Held in Victoria, the world’s first Botanic Gardens Climate Change Summit was presented with a comprehensive analysis of its collections by the Royal Botanic Gardens Victoria (RBGV).

The analysis showed that at least 26 per cent of the species will be put at risk with the climate conditions predicted for Melbourne over coming decades.

The representatives of 13 botanical organisations from around the world agreed to form an alliance to share their expertise, strengthen leadership and develop responses to the impacts of climate change on plants and plant landscapes.

They signed a declaration that they would work as an alliance to “safeguard life by protecting landscapes”.

Director and Chief Executive of RBGV, Tim Entwisle said botanic gardens needed to be part of a combined community and Government commitment to respond to climate change right now.

“Climate change is a threat to plants and to people,” Professor Entwisle said.

“Already it is changing what we can grow in our botanic gardens, streets and parks, and increasingly it will change our world.

“A tree planted now must survive the climate in 70 years, as well as today.”

He said it the responsibility of botanic garden agencies to adapt their gardens to the now unavoidable changes in climate.

“We are obliged to review what we grow, adapt our cultural landscapes with care and responsibility, and in some cases grow new plants and learn new horticultural techniques,” Professor Entwisle said.
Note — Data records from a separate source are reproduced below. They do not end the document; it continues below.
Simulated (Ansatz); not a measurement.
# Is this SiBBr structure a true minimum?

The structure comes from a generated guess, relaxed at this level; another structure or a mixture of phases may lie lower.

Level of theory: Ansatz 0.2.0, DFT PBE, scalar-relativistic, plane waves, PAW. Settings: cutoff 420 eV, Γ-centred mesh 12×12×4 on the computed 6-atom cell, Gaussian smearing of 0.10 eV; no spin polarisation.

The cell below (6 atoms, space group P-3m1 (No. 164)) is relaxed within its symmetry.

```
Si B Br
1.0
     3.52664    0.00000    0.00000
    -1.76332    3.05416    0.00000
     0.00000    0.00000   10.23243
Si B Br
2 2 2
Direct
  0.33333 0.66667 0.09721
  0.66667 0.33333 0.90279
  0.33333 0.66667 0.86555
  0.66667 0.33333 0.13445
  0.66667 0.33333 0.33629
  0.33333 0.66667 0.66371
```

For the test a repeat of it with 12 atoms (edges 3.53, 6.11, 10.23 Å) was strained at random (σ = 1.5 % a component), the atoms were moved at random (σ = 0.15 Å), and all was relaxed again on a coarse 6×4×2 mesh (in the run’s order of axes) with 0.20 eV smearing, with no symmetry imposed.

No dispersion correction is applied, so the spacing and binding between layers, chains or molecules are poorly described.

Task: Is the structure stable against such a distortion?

He said sticking their heads in the sand was not an option.

“We can’t just hope that this venerable old garden will survive as it is, or that our stunning Australian Garden at Cranbourne will keep supporting the same plants,” he said.

“If our botanic gardens are to do what we want them to do – to change the world, to connect people to nature, to inspire and transform – we must plan for the succession of our landscape.”